A Brief History of Sudan
Sudan has only taken its current geographical form relatively recently, combining the lands of several ancient kingdoms. I’ve written more than I usually do about the history of the country here, as it’s such a crucial aspect of visiting Sudan.
The Kingdom of Kush
- The fledgling Kingdom of Kush, located along the Nile region in what is now northern Sudan, was, (driven by gold in Kush and the need for more soldiers), subsumed by the rulers of ancient Egypt into the Middle Kingdom. around 2000 BC. This era was brought to an end by the invasion of the Hyksos nomads around 1720 BC .Eventually, a culturally distinct indigenous Kushite kingdom emerged at El Kurru, near present-day Dongola.
- Egyptian power revived during the New Kingdom (c. 1570–1100 BC), and Kush was once more incorporated into ancient Egypt, this time under the New Kingdom and governed by a viceroy.
- Eventually the Egyptians withdrew again and in the early eighth century BC, Kush emerged as an independent kingdom ruled from Napata. The Kushitesin their turn – the so called Black Pharaohs, slowly extended their influence into Egypt culminating in the Twenty-fifth Dynasty and an empire that equalled the size of Egypt at its height. This Nubian empire terminated in the end because of defeat by the much larger Assyrian empire.
- The Kushite court was forced to move south to Meroe near the Sixth Nile Cataract to escape successive Egyptian invasions. For several centuries thereafter, the Meroitic kingdom was able to grow independently of Egypt, though. Egyptian-influenced pharaonic tradition persisted. The rulers erected Nubian pyramids to contain their tombs. However they developed their own, Meroitic alphabet This empire was finally brought to an end when it was conquered by neighbouring kingdom of Axum. (350 AD)
- The three Nubian kingdoms Nobatia, Makuria and Alodia were Christianised in the sixth century.
- The Nile Valley did not undergo formal Islamization until the fourteenth-fifteenth century, following the decline of the Christian kingdoms.
- The kingdoms were succeeded by the Sultanate of Sennar in the early 16th century, which controlled large parts of the Nile Valley and the Eastern Desert, while other kingdoms controlled Darfur and the south.
- During the 1820s both regions, were seized by Muhammad Ali of Egypt
- An ongoing struggle for independence culminated in the modern Republic of Sudan formed in 1956, inheriting its boundaries from Anglo-Egyptian Sudan, established in 1899. For times predating 1899, usage of the term "Sudan" for the territory of the Republic of Sudan was somewhat anachronistic, and may have referred to the more diffuse concept of the Sudan.
- Since its independence in 1956, the history of Sudan has been plagued by internal conflict, leading to the secession of South Sudan on 9 July 2011,
Snippets of Information
- The name Sudan is short for Bilād as-Sudan, which in Arabic means “Land of the Blacks.”

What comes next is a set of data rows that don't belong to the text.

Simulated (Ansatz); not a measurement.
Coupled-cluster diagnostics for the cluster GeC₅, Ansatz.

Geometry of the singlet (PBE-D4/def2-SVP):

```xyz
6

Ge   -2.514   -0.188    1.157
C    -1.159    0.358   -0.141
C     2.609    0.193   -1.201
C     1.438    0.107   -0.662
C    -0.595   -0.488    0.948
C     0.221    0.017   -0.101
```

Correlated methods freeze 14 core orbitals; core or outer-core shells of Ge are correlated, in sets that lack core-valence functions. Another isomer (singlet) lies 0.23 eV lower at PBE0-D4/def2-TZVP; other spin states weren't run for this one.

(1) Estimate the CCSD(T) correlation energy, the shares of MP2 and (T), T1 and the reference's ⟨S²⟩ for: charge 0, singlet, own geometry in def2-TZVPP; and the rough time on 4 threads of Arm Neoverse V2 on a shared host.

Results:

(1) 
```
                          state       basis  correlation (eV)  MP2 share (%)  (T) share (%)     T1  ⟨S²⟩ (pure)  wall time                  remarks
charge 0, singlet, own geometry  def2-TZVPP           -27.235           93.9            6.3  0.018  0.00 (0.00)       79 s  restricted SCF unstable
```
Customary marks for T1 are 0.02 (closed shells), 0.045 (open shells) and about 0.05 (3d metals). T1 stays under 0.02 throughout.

- Sudan was the largest country in Africa prior to the secession of South Sudan in 2011. It is now the third largest, after Algeria and Democratic Republic of the Congo.
- 97% of the Sudan’s population are followers of Islam, and most of them embrace the Sunni form of Islam. The Sudanese base their legal system on Islamic Sharia Law. Women in the Sudan can be whipped in public by police officers for public indecency. Public indecency can entail getting into a car with a man they are not related to, or not dressing conservatively enough. Another legal, judicial punishment is stoning, usually for women for adultery. People can be sentenced to flogging for various crimes. In 2001, 53 Christians in the Sudan were flogged. In the Sudan, crucifixion is legal as a punishment. Alcohol is forbidden. When Sharia law was first enforced in 1983, the whole country’s stock of alcohol was poured into the Nile River.
- The official languages in the Sudan are Arabic and English.
Is Sudan a Poor Country?
46% of people live under the poverty line, however, Sudan is not eligible for sorely needed debt relief, due to still being on the United States list of State Sponsors of Terrorism. Negotiation is ongoing.